Notable moments included the red fruits as mentioned above, invading a barbecue of a local family and having one member of said family drag their greasy hands down the Inspector’s bright white coat, and Vincent having to be around his former boss at the leviathan ship repair factory.
Dialect
A game about language and how it dies.
Dialect is another Kickstarter I backed, and I happened to get in in the mail the day after I left for Seattle. Fortunately, I still got to play it at Go Play! Kindly facilitated by someone who was willing to accept five players rather than participate directly themselves, we played the Wolf Pack playset, with me just happening to draw the Ruler card and thus naturally playing the pack alpha.
In this game, play centers around inventing or changing new words that keeps your Isolation together and separate from the rest of the world. The humans on the edge of town did not interact with us much except for the “yellow-haired wolf” (who was eventually named Sunny, in direct contrast to our goddess Mother Moon) who eventually led to our community’s demise.
Notable words included “beamlit”, a word for happiness from the moon shining upon you, our Expletive, which was a very hard-to-produce sort of cough gag, and speaking in the future tense by waggling one’s shoulders.
Good Society
Romance. Scandal. Manners. Welcome to Good Society, the Jane Austen tabletop roleplaying game.

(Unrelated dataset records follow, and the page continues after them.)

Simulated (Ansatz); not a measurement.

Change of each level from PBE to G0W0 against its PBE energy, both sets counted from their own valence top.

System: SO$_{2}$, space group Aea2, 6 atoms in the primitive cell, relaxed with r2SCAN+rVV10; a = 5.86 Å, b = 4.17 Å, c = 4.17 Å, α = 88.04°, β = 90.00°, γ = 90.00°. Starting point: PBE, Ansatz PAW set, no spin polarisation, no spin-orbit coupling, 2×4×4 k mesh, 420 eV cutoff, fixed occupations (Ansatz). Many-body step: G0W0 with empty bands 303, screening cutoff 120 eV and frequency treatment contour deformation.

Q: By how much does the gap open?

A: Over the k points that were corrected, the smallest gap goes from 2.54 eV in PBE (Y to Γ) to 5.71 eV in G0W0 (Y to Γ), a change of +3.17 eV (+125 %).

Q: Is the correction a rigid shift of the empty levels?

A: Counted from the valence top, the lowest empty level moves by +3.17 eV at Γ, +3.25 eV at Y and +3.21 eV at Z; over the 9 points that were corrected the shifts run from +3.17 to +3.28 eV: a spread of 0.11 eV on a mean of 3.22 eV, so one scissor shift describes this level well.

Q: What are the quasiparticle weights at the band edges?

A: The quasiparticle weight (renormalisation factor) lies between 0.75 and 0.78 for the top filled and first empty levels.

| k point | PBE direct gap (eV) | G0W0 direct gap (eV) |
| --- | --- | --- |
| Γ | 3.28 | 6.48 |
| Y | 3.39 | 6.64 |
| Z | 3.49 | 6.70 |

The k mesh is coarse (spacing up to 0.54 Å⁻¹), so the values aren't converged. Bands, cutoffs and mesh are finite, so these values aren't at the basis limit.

This game is pretty much exactly what it says on the tin, and it’s great. The playbooks are societal roles in regency-era England, although I’m sure they could be ported with a little work. We chose to play with a level of historical accuracy that can be best described as “what we could remember from Pride and Prejudice” and has inspired me to go back and read that classic again.
I played Julia Croft, a very religious woman who was trying at all costs to get her unmarried, childless aunt to absolutely not marry, since I was her presumed heir. I was successful through some truly heinous blackmailing of my aunt’s suitor’s son, who I had discovered had been fooling around with the brother of the captain, played by the person sitting across the table from me.
Notable moments included me referencing Fordyce’s Sermons, a whole host of people barging into the home of the New Arrival (a playbook about someone from somewhere else who does not understand social custom), and an insistence by the table that everyone describe what they were wearing to the dance.
Danger Patrol (Pocket Edition)
Action adventure roleplaying in the World of Tomorrow!
Dr. Tesla! Robot Professor! Has metal fists and 5 PhDs! Played by an actor who’s attitude can best be described as “how Alec Guinness felt about Star Wars”. When playing Danger Patrol, one is playing a game about retro-futurist sci-fi in a TV era of your choice, and our ‘setting’ was a 1970’s show on the brink of cancellation at its season finale. The show was about Dr. Tesla and his companions, including a Mystic Detective, the Eye of Ra (who wore an amulet of the Eye of Horus because the writers did not know better), an Atomic Daredevil (played by a producer’s niece because she had a crush on the Intrepid Pilot), and the Intrepid Pilot (the most stereotypical hero of a sci-fi show you can imagine).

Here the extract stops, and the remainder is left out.